Translation of the Route is the first collection by award-winning Argentine poet Laura Wittner to be available in English translation. In poems that are precise, frank and finely tuned, Wittner explores the specificities of daily life – thunder at night, coffee stains, fleeting conversations and the rest – as well as parental love, life after marriage, and the reignition of the self in middle age.
Laura Wittner is joined by her translator, the Mexican-Scottish poet Juana Adcock, for a dual-language reading from Translations of the Route, followed by a Q&A chaired by Cecilia Rossi.
Laura Wittner is an award-winning poet and translator from Argentina. Her books of poetry include El pasillo del tren (1996), Los cosacos (1998), Las últimas mudanzas (2001), La tomadora de café (2005), Lluvias (2009), Balbuceos en una misma dirección (2011), La altura (2016), Lugares donde una no está (2017) and Traducción de la ruta (2020). She has also published more than 20 books for children, most recently Cual para tal (2022), ¿Y comieron perdices? (2023) and Se pide un deseo (2023), and a work of non-fiction, Se vive y se traduce (Entropía, 2021). As a literary translator Wittner has translated books by Leonard Cohen, David Markson, M. John Harrison, Cynan Jones, Claire-Louise Bennett, Katherine Mansfield and James Schuyler, among many others.

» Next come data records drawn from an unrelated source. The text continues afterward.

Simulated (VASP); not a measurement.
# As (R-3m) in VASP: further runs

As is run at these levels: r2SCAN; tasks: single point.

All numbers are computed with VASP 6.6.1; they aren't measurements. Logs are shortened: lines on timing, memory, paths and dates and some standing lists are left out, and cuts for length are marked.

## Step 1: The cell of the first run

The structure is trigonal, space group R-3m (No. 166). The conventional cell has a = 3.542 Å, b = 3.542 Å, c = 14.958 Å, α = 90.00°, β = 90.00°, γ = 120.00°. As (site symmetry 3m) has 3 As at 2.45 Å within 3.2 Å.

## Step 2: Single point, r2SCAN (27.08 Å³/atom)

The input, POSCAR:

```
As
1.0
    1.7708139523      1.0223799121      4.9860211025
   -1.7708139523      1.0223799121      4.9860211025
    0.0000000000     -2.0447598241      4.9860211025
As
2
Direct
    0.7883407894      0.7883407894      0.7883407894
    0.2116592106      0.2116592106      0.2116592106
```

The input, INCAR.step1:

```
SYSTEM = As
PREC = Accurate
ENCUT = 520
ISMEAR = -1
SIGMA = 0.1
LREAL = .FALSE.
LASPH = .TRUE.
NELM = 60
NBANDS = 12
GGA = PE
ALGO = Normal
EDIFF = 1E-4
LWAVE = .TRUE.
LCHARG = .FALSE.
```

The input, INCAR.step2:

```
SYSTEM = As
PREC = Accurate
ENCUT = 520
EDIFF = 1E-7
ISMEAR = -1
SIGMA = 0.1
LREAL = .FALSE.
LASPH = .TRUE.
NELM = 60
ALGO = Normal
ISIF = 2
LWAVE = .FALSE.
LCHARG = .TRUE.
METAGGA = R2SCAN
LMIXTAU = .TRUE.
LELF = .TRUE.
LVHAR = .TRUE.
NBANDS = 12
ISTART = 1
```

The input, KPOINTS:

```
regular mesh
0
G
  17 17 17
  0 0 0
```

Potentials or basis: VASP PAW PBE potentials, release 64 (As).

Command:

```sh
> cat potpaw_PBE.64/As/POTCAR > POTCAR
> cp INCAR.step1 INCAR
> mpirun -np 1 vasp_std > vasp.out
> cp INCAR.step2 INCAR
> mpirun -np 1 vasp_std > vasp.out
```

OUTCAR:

Juana Adcock is a Mexican poet, translator and editor based in Scotland. She is the author of Manca (Tierra Adentro, 2014); Split (Blue Diode, 2019), which was a Poetry Book Society Choice and was included in the Guardian’s Best Poetry of 2019; Vestigial (Stewed Rhubarb, 2022); and I Sugar the Bones (Out-Spoken Press, 2024). She is co-editor of the anthology of poetry by Latin American women Temporary Archives (Arc Publications, 2022), and her translation of the Mè’phàà poet Hubert Matiúwàa’s The Dogs Dreamt received a PEN Translates award. She has also translated Lola Ancira’s The Sadness of Shadows (MTO Press, 2024).